In the case of Vserv Global, Maharashtra’s AAR bench upheld that back office support services now qualify as ‘intermediary’ services. This service will be liable to 18% Goods and Services Tax (GST). The AAR further added that to qualify a transaction as an export service, it must satisfy all five components of export services concurrently; whereas the services provided by the applicant are not eligible for ‘export of services’ and therefore does not qualify for a ‘zero rate supply’ under section 16(1) of the IGST Act, 2017.
National Association of Software and Services Companies (Nasscom) was highly critical of the move and stated that the ruling would result in potential job losses and depress India’s image as a global service provider.
In a detailed statement Nasscom asserted “If the implication of this ruling is not suitably clarified, it will make our companies non-competitive in the global market, potentially resulting in loss of revenue, jobs and customers…at a time when, when India’s image is bullish on ease of doing business parameters, it is advisable that we ensure a transparent and clear tax regime to maintain our global leadership position.”

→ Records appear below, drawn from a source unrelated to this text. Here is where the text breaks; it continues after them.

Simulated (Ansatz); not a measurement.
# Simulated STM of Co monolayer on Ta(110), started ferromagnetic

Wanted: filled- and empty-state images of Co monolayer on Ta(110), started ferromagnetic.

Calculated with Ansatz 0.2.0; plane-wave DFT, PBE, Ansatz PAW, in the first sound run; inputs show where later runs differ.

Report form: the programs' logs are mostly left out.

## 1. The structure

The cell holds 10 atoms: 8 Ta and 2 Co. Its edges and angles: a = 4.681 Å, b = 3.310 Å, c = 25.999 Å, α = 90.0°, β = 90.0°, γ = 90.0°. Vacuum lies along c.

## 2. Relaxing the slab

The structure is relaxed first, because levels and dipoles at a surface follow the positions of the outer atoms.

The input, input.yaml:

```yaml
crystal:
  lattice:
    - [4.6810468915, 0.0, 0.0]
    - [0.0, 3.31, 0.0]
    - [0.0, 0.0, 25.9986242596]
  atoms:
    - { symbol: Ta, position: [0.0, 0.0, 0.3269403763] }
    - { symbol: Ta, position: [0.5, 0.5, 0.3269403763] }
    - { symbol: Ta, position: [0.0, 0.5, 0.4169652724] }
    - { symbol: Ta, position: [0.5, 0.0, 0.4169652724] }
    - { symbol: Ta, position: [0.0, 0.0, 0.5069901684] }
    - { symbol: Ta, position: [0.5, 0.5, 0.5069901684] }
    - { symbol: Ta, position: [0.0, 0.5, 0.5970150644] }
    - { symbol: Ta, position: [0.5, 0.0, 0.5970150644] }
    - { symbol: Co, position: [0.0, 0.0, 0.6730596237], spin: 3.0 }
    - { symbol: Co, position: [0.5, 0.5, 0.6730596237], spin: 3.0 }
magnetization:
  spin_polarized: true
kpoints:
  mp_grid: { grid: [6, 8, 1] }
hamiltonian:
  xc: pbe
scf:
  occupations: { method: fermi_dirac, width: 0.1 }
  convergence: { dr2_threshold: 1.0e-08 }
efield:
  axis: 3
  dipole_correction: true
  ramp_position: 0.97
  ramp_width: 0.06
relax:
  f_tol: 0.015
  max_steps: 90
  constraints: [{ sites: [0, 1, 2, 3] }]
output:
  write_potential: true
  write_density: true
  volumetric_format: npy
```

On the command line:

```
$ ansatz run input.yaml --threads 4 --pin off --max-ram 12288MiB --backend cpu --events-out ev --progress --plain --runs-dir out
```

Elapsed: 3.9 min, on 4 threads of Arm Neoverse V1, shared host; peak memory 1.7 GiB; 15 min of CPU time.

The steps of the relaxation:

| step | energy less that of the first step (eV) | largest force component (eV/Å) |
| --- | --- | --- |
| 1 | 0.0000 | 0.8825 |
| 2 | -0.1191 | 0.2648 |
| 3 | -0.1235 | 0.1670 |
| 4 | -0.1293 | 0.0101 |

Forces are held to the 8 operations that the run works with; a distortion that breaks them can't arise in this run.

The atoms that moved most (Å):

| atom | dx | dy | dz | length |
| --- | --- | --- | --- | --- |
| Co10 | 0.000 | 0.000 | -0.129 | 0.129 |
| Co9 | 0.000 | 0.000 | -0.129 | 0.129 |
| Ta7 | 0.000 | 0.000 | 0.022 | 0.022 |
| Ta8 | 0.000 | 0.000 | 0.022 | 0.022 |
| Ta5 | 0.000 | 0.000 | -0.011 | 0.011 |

The ruling may result in a substantial tax demand from some of industries biggest players since India is amongst the largest exporter of ITeS, and will also directly impact the GIC’s in the country who employ a large chunk of the nation’s population.
Legal experts suggest that while AAR rulings are not binding and have no precedent value, this particular ruling may cause massive confusion and lead to unwarranted disputes.
The ruling has caused a considerable uproar in the India markets and can possibly stunt an environment for healthy competition. However, NASSCOM is hopeful that the government will step in soon and put an end to this confusion.